Moreover, the enterprise must be separate from the pattern of racketeering activity. Turkette, supra; First Capital Asset Mgmt., Inc. v. Satinwood, Inc., 385 F.3d 159, 173 (2d Cir. 2004). "If the sole purpose of the alleged enterprise is to perpetuate the alleged fraud, there can be no enterprise for RICO purposes." Atkins v. Apollo Real Estate Advisors, L.P., 2008 WL 1926684, at *15 (E.D.N.Y. Apr. 30, 2008) (citing Goldfine v. Sichenzia, 118 F. Supp.2d 392, 401 (S.D.N.Y. 2000)); see also Gristede's Foods, Inc. v. Unkechauge Nation, 532 F. Supp.2d 439, 447 (E.D.N.Y. 2007) ("To state a claim under Section 1962(b), a plaintiff must allege that he suffered an injury resulting from the defendant's acquisition or maintenance of its interest [in an enterprise], as distinct from an injury caused by the predicate acts alone") (citations and internal quotation marks omitted); First Capital Asset Mgmt., Inc., 385 F.3d at 174 (no enterprise where plaintiffs failed "to detail any course of fraudulent or illegal conduct separate and distinct from the alleged predicate racketeering acts themselves") (emphasis in original).

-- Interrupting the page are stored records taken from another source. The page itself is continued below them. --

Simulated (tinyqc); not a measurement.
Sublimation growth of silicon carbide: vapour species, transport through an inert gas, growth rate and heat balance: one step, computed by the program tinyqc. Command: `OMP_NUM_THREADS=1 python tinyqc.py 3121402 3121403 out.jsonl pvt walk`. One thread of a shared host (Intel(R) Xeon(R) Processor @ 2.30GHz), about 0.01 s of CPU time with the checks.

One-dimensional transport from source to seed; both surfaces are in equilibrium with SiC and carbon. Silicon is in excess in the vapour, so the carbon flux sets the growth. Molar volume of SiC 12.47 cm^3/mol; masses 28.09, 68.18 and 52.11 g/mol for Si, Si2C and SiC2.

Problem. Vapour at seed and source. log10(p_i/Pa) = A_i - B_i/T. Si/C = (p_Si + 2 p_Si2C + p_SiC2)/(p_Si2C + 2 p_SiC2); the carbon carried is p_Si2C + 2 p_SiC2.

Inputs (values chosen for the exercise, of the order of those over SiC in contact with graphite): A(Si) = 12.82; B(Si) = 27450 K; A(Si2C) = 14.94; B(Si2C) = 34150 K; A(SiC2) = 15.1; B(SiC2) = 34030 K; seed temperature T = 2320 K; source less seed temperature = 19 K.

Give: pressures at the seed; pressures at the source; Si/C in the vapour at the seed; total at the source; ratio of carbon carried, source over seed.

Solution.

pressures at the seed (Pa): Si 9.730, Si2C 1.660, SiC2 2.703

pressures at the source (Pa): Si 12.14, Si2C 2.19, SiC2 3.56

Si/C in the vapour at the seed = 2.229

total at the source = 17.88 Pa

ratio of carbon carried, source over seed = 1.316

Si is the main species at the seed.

Plaintiffs make no allegations of an enterprise separate and apart from the alleged fraud. Rather, they allege that defendants "induced, intercepted, defrauded, converted and fraudulently obtained" funds from Canada Bread; used "fraudulent" protocol to open the second operating account; "wired fraudulent instructions" to Canada Bread; and sent "fraudulent correspondence" to Canada Bread. Compl. ¶¶ 2-4. Accordingly, plaintiffs have failed to allege an enterprise. Plaintiffs' argument that defendants' purpose was to defraud plaintiffs of monies through a fraudulent account and fraudulent papers, Pls.' Opp. at 17, further reinforces this conclusion.

Plaintiffs' quotation from United States v. Rastelli, 870 F.2d 822, 828 (2d Cir. 1989), refers to the knowledge of a RICO enterprise required to sustain a RICO conspiracy conviction and has no relevance to the question of whether an enterprise existed.

B. Maintenance or Participation in an Enterprise 1. § 1962(b)

To state a claim under § 1962(b), plaintiffs must allege that defendants acquired or maintained, through a pattern of racketeering activity or through the collection of an unlawful debt, interest or control of any enterprise. Discon, Inc. v. NYNEX Corp., 93 F.3d 1055, 1062-63 (2d Cir. 1996), vacated on other grounds, 525 U.S. 118 (1998). There are no such allegations in plaintiffs' Complaint. The allegations concerning Alabama Realty, Quality Silver Pasta, and Gold Pasta only detail these entities' places of principal business and, in the case of the two pasta companies, their ownership by Fortunato DiNatale, but do not indicate how they were acquired or financed. Plaintiffs' allegation that funds from the second operating account were funneled into unspecified personal interests of Fortunato DiNatale does not satisfy this requirement.

Under § 1962(b), in contrast to § 1962(c), "[t]he 'enterprise' referred to . . . is . . . something acquired through the use of illegal activities or by money obtained from illegal activities." National Organization for Women, Inc. v. Scheidler, 510 U.S. 249, 259 (1994).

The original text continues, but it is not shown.